On the other hand, the U.S. government has arrogated to itself the illegal and uncostutional right to:
Kidnap any U.S. citizen and hold hi/r in a dungeon forever, without charges or a trial;
Torture any U.S. citizen without charges or a trial;
Assassinate any U.S. citizen without charges or a trial;
Gin up bogus kangaroo court charges against any U.S. citizen resulting in prison terms of 35 years and up for trivial minor infractions of the Terms of Use of public computer systems like the ones at MIT.
…But no worries. It’s not quite as bad as Stalin’s purges. Yet!
Nothing to see here, folks! Move along!
Harold Samson
@Temporarily Max McGee (soon enough to be Andy K again):
To really get the “little people” bickering and exhausted, send in someone like mclaren to say sensible things in such an insulting and angry way that people are turned off to any sensible points.
Call it “truth trolling.”
chopper
@mclaren:
Yes, it’s only a little bit less than Stalinism. Given that half my family was killed by that government, I’d say you’re right on the money. So far Obama has killed only 45% of my family here in the US.
Bloix
Greenwald was not “a porn industry executive.” He was an investor in a limited liability company that had, among other interests, an investment in pornography. This puts him on a par with, say, JW “Bill” Marriott, Jr., CEO of the Marriott hotel company, Mormon bishop, and purveyor of pornography into every hotel room his company manages.

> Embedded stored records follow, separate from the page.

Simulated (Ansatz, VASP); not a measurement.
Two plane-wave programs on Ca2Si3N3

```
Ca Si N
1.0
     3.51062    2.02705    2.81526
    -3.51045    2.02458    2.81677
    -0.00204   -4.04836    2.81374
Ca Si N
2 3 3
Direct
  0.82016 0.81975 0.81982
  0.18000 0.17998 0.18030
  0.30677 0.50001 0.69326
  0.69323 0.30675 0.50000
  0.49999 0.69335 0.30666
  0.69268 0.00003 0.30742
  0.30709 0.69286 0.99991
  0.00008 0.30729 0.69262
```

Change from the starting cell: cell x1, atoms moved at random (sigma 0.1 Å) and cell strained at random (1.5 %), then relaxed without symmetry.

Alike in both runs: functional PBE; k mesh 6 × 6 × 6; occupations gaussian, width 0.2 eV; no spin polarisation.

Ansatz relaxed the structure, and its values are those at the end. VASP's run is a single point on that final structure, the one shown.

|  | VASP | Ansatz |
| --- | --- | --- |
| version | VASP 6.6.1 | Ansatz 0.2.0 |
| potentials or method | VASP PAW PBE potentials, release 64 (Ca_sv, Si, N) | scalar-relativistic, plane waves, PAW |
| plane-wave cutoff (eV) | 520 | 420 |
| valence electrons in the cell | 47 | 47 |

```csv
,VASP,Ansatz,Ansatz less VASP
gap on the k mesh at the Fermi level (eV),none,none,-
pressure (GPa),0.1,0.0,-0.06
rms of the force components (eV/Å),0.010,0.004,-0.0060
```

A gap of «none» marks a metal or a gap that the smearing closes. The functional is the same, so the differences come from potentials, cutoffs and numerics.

see http://www.theguardian.com/commentisfree/2013/jun/26/nsa-revelations-response-to-smears
FlipYrWhig
@Harold Samson: how about sending a condescending, superior doucheweasel into the end of a long thread to try to win arguments through the arcane art of Smug-fu? Or do you just provide that service for free?
Harold Samson
@FlipYrWhig:
You win.
Temporarily Max McGee (soon enough to be Andy K again)
@Harold Samson:
No, call it half-truth trolling. That’s the problem.
I have pointed this out before: Neuter the NSA and, while you might stop the some snooping on your average Joe, you’ll also stop that agency from keeping an eye on banks in the Cayman Islands. Who benefits more, Joe or those who want to hide their banking activities? Is it Joe, or is it someone who wants to launder money from the US, through an offshore bank into the hands of some paramilitaries in order to quash strikes in the oil and natural gas fields of Central Asia- or back into the US to quash strikes here?
Until you start talking truth about both edges of the sword, it ain’t truth trolling.
different-church-lady
I’m not seeing my fuckin’ ice cream in the next thread…
different-church-lady
@Temporarily Max McGee (soon enough to be Andy K again):
Next time, bet on the trifecta.
Temporarily Max McGee (soon enough to be Andy K again)
@Bloix:
Yeah…I’m not getting that sense of distance from Greenwald’s partner in the venture, who was directing some of the films himself.
doofus
@different-church-lady: I was rooting for you too.
Harold Samson
@Temporarily Max McGee (soon enough to be Andy K again):
No one without a clearance really knows how much NSA spying helps the “good guys” catch the “bad criminals.”
Perhaps Greenwald has some docs from Snowden revealing those cases. Would you trust him to release info that casts the NSA in a good light?
Temporarily Max McGee (soon enough to be Andy K again)
@Harold Samson:
Trust him? Moot point: He’d never do it. Greenwald’s feverishly Manichean.
mclaren
@chopper:
And once again we get an astroturfing Pentagon troll dredging up the old “Obama must be Stalin LOL!” smear.
Show me where I or anyone else, like John Cole or Corner Stone, who objects to the gross violations of the constitution by the U.S. government, has ever accused Obama of murdering millions of people.
Show me where I have called Obama “another Stalin.”
Clearly, Obama or the even worse authoritarian Joe Biden (author of the 1995 Omnibus Counterterrorism Act which served as the basis of the illegal unconstitutional USA Patriot Act), are not dictators. These people are not ordering the murder of millions of U.S. citizens. These people have not built concentration camps, nor have they set up internal passports, nor have they deported U.S. citizens to gulags, nor have they set up mass public torture festivals, or anything else closely similar.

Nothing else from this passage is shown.